[postgis-devel] Validity flag

Thu Nov 15 02:47:09 PST 2018

On 15/11/2018 11:01, Darafei "Komяpa" Praliaskouski wrote:
>     We have had lots of discussions internally about whether validity is
>     linked or not to the handling of precision (i.e. coordinates snapped to
>     a regular grid rather than using the floating point irregular grid). We
>     finally conclude discussions about handling of precision should be
>     postponed and we should focus first on validity (even if we already have
>     some ideas about a ST_Valid variant that takes a precision as
>     arguments).
> 
>  
> Is there any spec that defines "Valid within precision"?
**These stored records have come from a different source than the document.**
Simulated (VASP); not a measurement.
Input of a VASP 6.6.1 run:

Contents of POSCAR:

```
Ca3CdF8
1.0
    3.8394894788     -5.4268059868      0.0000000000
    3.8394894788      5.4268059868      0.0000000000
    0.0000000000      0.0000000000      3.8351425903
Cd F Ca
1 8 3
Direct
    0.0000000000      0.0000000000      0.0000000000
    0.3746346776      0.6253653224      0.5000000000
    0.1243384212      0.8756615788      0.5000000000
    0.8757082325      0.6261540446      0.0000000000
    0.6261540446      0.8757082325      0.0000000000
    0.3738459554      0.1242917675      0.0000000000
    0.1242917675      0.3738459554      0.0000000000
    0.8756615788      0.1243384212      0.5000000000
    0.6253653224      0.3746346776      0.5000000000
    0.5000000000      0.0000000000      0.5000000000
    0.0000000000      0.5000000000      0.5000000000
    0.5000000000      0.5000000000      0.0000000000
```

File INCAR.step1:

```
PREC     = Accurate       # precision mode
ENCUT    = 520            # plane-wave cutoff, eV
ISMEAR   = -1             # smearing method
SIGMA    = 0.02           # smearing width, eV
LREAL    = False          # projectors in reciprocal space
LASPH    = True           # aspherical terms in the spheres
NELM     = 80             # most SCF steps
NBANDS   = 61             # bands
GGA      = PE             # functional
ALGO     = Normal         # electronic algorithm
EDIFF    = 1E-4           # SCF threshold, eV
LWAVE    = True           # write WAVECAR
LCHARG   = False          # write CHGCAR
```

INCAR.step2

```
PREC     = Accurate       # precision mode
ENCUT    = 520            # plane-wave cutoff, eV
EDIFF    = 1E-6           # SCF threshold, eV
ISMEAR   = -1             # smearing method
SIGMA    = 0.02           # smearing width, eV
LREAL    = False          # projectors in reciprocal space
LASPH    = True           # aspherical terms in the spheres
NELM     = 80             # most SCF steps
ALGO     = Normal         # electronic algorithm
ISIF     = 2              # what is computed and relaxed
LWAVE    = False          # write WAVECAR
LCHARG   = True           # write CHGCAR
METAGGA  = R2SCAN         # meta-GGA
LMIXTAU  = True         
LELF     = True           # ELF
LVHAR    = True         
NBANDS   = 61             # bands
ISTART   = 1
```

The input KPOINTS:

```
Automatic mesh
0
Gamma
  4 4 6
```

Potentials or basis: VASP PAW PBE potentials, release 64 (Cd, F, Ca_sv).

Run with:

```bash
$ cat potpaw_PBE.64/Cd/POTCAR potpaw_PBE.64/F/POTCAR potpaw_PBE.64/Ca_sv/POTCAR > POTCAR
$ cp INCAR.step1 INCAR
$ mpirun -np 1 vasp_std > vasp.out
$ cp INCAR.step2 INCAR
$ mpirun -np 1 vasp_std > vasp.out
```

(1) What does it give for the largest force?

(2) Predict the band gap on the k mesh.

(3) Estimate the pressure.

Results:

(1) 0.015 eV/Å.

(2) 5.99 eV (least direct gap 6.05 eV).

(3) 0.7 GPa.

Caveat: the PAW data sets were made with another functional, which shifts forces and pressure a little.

Actually not more than a spec that defines "valid within precision of
floating points" I think. Changing the "snapping grid" of numbers, from
an irregular one to a regular one, does not really change the concept of
validity.
But of course, it changes the predicates that are used, that should be
aware of the precision as a tolerance for distance, intersection, etc.

> 
>     We then propose to add a new bit in the header to handle the
>     validity state.
>     Two states Valid/Unknown should be ok, meaning that geometries that have
>     already been tested as valid do not have to be tested again, and invalid
>     and unknown geometries are treated the same way.
>     We could add another bit to deal with a three-state:
>     Valid/Invalid/Unknown, but I am not totally sure it is needed.
> 
> 
> Bit number two (depending on side you count) in gserialized is already
> called Validity:
> https://github.com/postgis/postgis/blob/d1e5a63aac0078b6699702d8758dc1f0c7714841/liblwgeom/g_serialized.txt#L45 

Yes I saw that as well, but it is not used actually anywhere in the code.

>  
> 
> 
>     There was previously the question of whether to have a validity state by
>     geometry backend, since backends may answer differently about validity.
>     But it appears differences are due to one of the backends that may have
>     a buggy implementation of the validity check for some cases.
> 
>     For example, PolygonZ with random coordinates on Z are valid for GEOS,
>     and should not be.
>     In theory, on very extreme cases at the limit of floating point
>     representation, GEOS and SFCGAL may have predicates that answer
>     differently, but in practice, despite our efforts, we are not able to
>     exhibit such cases.
> 
> 
> Do we need ST_IsValid to actually call both implementations and store
> AND of them in Validity bit? Can we also print the mismatch warning then?

I would prefer both implementations to agree, at least in 2D.

>  
> 
>     So we would prefer to have only one definition of validity for everyone
>     and fix validity test bugs of one or the other backend.
> 
>     The validity state could also be enforced by adding a type modifier,
>     like Geometry(point, 4326, valid). We do not have a strong opinion about
>     that, any pro/cons ?
> 
> 
> No pro that I see. You can't enforce typmod on function signature, so
> it's not that useful - you can't define a function that will only
> operate on valid inputs.

Good point.
So, what a typmod brings can always be done by CHECK constraints on a
table ? It gives just a little bit more documentation, but that's it ?

>  
> 
> 
>     We propose to add/modify the following functions:
> 
>     - ST_IsValid:
>       - if the geometry has a validity flag set to Valid, do not do anything
>       - otherwise, test if the geometry is valid.
>     - ST_Validate(geom) : calls ST_IsValid and sets the validity flag if it
>     is Valid
>     - ST_HasValidityFlag(geom)
>     - ST_ForceValidityFlag(geom, is_valid), force the validity flag. To be
>     used with caution.
> 
> 
> Did you say that invalid in SFCGAL can crash backend? Well, that's a way
> to DoS a database, so better not be implemented.
> 
> I have a feeling it's a job for something like VACUUM, to walk the
> tables and validate geometries in background.

Interesting. Is there a way to add a custom function to VACUUM ?